Photo by David Bazemore

IN THE ASTOUNDING LEGACY OF HANDEL operas that now, at long last, assumes its rightful place on world stages, Rodelinda stands apart. It deals not with gods, magicians and philandering Roman generals but with humans subject to human-size emotions. Its characters fall in and out of love, even as you and I, and they sing to one another in love music more poignant, more unbearably beautiful, than you or I could ever fashion. Some of their behavior seems irrational at times: Why would the deposed King Bertarido leave his wife and child in the hands of his enemies while roaming around incognito plotting his return to power? But behavior irrational by 1999 standards may not have been so in its own time; try to straighten out the scenario of, say, Shakespeare's Measure for Measure and you'll see what I mean.

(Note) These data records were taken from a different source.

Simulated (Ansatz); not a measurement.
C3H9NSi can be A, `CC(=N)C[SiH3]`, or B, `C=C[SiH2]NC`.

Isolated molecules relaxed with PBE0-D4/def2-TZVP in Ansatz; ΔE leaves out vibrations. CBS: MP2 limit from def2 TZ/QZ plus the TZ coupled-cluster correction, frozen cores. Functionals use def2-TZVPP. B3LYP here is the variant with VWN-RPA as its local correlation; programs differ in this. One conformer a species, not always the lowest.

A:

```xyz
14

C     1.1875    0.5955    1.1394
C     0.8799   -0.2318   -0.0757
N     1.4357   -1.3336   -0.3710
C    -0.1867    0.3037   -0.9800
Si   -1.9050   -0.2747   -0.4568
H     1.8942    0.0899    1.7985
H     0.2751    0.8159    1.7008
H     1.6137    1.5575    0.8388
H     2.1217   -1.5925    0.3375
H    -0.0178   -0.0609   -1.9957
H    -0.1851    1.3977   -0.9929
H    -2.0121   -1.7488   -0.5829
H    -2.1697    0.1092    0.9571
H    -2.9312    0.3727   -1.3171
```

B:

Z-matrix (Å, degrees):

Rodelinda dates from 1725, the glory days of Handel's reign over London opera; the soprano Cuzzoni and the castrato Senesino sang the principal roles — the Callas and Pavarotti of their time. A performance at Smith College in 1931 is generally credited with awakening American awareness of Handel's operas in anything close to authentic versions; the production that capped the Music Academy of the West's summer festival two weekends ago seems to have had the same effect on Santa Barbarians. In the small and comfortable Lobero Theater, surprise and delight were everywhere apparent.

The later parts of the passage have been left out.